Brilliant. Absolutely brilliant. A great idea.
wrote 207 days ago
wow, this was really good. i like it a lot :)
I'm glad you are not done with this yet because i can't wait to read more :) It has great potential...
wrote 241 days ago
Nice. I really enjoyed this and I could actually feel the strong feelings in beween Sophie and Victor. I think you should make her get more yellow plates or something to add more obstacles in her quest to make Victor live.

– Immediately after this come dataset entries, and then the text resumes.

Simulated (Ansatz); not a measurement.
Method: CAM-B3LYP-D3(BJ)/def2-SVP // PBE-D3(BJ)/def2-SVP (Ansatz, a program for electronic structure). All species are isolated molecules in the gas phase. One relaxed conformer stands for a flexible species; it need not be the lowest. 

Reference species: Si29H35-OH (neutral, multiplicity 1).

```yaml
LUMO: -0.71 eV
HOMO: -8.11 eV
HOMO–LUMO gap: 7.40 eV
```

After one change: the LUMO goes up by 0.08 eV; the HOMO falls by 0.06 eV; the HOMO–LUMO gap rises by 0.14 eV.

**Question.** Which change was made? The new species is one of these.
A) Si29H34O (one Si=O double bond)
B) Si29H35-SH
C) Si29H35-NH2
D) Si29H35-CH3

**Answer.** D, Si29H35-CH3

I absolutely love this. One of the best stories I've read in a while.
wrote 254 days ago
I think this is a lovely story. Very creative and original. I love how you've used 'movements' instead of chapters. Good work!
wrote 256 days ago
I think I love this, a bit. Very cool concept, it felt fresh and interesting to me. I found some tense problems, particularly in early movements, and some passive voice that could be activated. Overall, I think your characterization and description are both well done! :) Some of the early dialogue seemed a little pretentious to me, and their falling in love seemed randomly sudden. I'd like to see a little more lead in to this, possibly by describing their relation to each other earlier on in the vignette. On a first pass it seems like they're perfect strangers.Great writing! Let me know when you post more! :)
wrote 257 days ago
I'm really fond of this story so far. Definitely watchlisting it. Your descriptions are beautiful, especially when describing your main characters. The fire and water analogy was brilliant. I didn't notice any grammar or punctuation errors -- this is very fluid and well-written. Calling chapters movements is excellent -- I'm a musician, so I was way able to relate. My only critique is the way the beginning of Movement 2 is structured. It doesn't flow as well, and left me feeling a bit confused (until I went back and read it again and realized what had happened). But maybe that's the effect you were going for. In any case, this is wonderfully written. I'm definitely looking forward to reading the rest of what happens! :D
=? i see no update lol
Interesting!! I liked it :D
I like it, and I'm either confused because some parts were missing, or because I read too fast because I wanted to see how it ended. I'm not too sure. I don't think I made the connection that she was pregnant in the dream -- though I did make one that suggested they wanted to have kids -- so that was kind of sudden. But, I may have just missed that while reading. Very nice :) good work. I'll have to come back and read more :)
wrote 258 days ago
this was awesome. totally agree with safs
Very good! I liked it, it was funny and sad (the divorced part-anyway) at the same time. I have yet to read it all, but I enjoyed it! I'll check back soon.
i read half of it and i like it
I've only read a bit, but so far I'm enthralled, this is very interesting. I liked the use of movements instead of chapters. Good job
wrote 259 days ago
I've only read a bit of this story (Finals. No time to read lol) but so far I love it! Can't wait to finish it. I love the main character. *Neicy*
wrote 261 days ago
This is VERY well written, and I am excited for the new additions :)
wrote 264 days ago
I got so into it that when I got the end I said, "...THAT'S IT?!"It was very well written and unexpected. Excited for the next two movements!
wow, hey this is reall ygood. your writing has a lot od depth to it and that's what had me compelled :p
yeah i do really like this i can't wait for the other movements! i think its probably more of a novella than a short story but thats ok to!
Hey Jasmine! You wrote more, thats good. Keep going, I live your short story. I love it. If you could, could you check out my poems? You've alredy read them, but i hope you can comment on them. If you would, could you check out A Peach In My Nightstand and I Live For Her ? Thank you! Artemis
wrote 265 days ago
This is amazingly well written!
I couldnt stop reading! I loved it. I feel like I know know them, even though Ive only read a little. I'm beginning to feel their character. :) I really like it.
Wow, this was really good. I totally got into it [: beautifully written.